AraSentEval 2026: A Shared Task on Sentiment Analysis and Swapping in Arabic
Hosted with OSACT7 Workshop at LREC 2026
1. Overview of the Proposed Task
Sentiment analysis remains a cornerstone of Natural Language Processing (NLP), with critical applications ranging from social media monitoring to customer feedback analysis. While significant progress has been made, the Arabic language presents unique challenges due to its rich morphology and extensive dialectal variation. Most user-generated content, the primary source for sentiment data, is written in dialectal Arabic, which is often under-resourced and differs significantly from Modern Standard Arabic (MSA).
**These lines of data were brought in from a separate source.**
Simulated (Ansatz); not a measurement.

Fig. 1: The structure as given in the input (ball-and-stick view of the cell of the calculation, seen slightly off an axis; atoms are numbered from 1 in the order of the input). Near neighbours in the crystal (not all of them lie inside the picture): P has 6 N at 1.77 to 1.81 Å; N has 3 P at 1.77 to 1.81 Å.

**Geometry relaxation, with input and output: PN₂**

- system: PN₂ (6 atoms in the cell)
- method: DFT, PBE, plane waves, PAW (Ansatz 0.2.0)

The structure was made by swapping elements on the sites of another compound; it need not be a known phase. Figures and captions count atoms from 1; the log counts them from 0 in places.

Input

To address these challenges and foster innovation in Arabic NLP, we propose the Shared Task on Sentiment Analysis and Swapping in Arabic (AraSentEval). This task is designed to move beyond standard sentiment classification by evaluating both the understanding and generation of sentiment in diverse Arabic contexts. AraSentEval comprises two distinct but complementary subtasks:
- Subtask 1: Arabic Dialect Sentiment Analysis: A multi-class classification task focused on identifying the sentiment (positive, negative, or neutral) of texts written in various Arabic dialects. This subtask emphasizes the need for robust models that can handle the lexical and syntactic diversity of the Arab world.
- Subtask 2: Arabic Sentiment Swap: A generative task where participants’ systems must rewrite a given sentence to invert its sentiment polarity (e.g., positive to negative) while preserving its core meaning. This challenges models to go beyond surface-level cues and demonstrate a deeper grasp of semantics and syntax.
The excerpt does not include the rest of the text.